The Caves of Steel by Isaac Asimov stood on my parents’ bookshelves when I was 15 and I looked at it almost every day without interest. It seemed on the face of it like a good idea, a detective story blended with science fiction. Fusing genres has always appealed to me. But I read a few pages of it and found the characterisation trite. I didn’t want to waste my time on it.
Maybe I made the wrong decision. Asimov was a very smart man. I know that. He wrote brilliantly about science. He also took novel-writing very seriously and he must have been doing something right because among my friends he had many fans and, although not passionate readers, they were passionate about his books.
So I’ve had it in the back of my mind that I’d read The Caves of Steel all the way through one day and maybe even other books by Asimov too.
Finally I got around to reading it this month.
I’m so glad I did because in doing so I fulfilled one of my new year’s resolutions (to read shorter books) and at the same time rid myself of a doubt that had niggled for many years.
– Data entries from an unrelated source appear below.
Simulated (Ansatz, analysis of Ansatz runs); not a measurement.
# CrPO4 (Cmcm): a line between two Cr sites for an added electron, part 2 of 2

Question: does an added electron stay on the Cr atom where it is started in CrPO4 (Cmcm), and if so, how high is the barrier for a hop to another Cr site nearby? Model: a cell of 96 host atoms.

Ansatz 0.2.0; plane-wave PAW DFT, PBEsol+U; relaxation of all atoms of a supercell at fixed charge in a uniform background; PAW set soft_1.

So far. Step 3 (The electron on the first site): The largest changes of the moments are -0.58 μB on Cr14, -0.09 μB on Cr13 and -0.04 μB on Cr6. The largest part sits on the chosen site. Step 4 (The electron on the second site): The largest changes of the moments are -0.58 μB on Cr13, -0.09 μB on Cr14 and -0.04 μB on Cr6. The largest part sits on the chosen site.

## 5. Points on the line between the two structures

The characterisation still didn’t grip me. The ideas were as expected. Asimov’s ideas have been around so long they are commonplace whether or not you’ve read his books. But the novel was mildly entertaining and even enjoyable in places. Asimov has great technique. He has a very logical mind and in this novel he was careful to construct a satisfying plot. I like writers who respect their readers in this way. You can see it pays dividends. Asimov has passionate fans.
But I think I made the right decision when I was 15. I was better off reading Dostoyevsky and D. H. Lawrence. I could be equally passionate in my way. I didn’t need a book about robots to teach me what it meant to be human.
Still, I really like the title of this book: The Caves of Steel.